The pros and cons of dividend investing

One of the more controversial investing topics confronted by near-retirees once they pass the age of 60 is the efficacy of dividend investing. One school of thought is that once you are near the stage of needing to draw income from portfolios, every investment should pay interest or dividends. That would rule out non-dividend-paying stocks you hope will rise in value, which generate only capital gains.

In his book You Can Retire Sooner Than You Think, author and financial planner Wes Moss makes the case for retirees age 60 or older having 100% of their portfolio in income-generating vehicles: whether interest, dividends, rental income from REITs or other securities: “Everything should be paying you an income from age 60 on.”

But there is a “total return” camp that argues total returns on your investments are what count, whether generated by capital gains, or cap gains combined with a growing stream of dividend income. In his series of “stop doing” blogs, Toronto-based Chartered Financial Analyst and advisor Steve Lowrie argues investors should stop chasing dividends.

Investors seeking a reliable income stream for retirement “should stop building their investment strategy around dividend-paying stocks (or higher-interest-yielding bonds) in isolation, without considering them in the context of their total wealth management,” Lowrie wrote. Total-return investing considers a more meaningful question: “What will optimize your ability to generate a reliable retirement cash flow today AND maintain or increase the value of your investments for future goals?”
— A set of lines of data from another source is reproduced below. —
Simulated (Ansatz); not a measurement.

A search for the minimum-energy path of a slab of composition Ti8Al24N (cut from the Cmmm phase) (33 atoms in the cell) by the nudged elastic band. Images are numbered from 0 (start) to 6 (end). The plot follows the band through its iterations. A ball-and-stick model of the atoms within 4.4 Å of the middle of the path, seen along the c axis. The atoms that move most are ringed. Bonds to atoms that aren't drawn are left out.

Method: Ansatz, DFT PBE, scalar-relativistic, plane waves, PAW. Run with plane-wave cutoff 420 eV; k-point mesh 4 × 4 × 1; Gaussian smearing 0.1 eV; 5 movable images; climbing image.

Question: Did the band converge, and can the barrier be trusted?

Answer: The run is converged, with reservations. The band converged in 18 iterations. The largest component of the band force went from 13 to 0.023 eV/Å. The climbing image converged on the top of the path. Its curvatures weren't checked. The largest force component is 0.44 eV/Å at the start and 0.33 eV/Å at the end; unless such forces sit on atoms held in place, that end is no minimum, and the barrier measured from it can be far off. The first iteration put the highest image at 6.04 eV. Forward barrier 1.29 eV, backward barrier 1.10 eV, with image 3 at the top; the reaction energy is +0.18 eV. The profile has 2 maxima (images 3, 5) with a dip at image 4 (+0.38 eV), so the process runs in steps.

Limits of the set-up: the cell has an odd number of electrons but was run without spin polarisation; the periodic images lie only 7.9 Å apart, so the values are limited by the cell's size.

Lowrie says the temptation to chase high dividends is similar to what fixed-income investors face with low GIC yields. “People don’t realize they are taking on extra risk when they start selling bonds to add to their dividends.” In market downturns, you often see the phenomenon of “accidental high yielders” when the stock price falls so much the dividend yield appears to spike. But “a 4% yield doesn’t do any good if the stock falls 40%,” Lowrie notes.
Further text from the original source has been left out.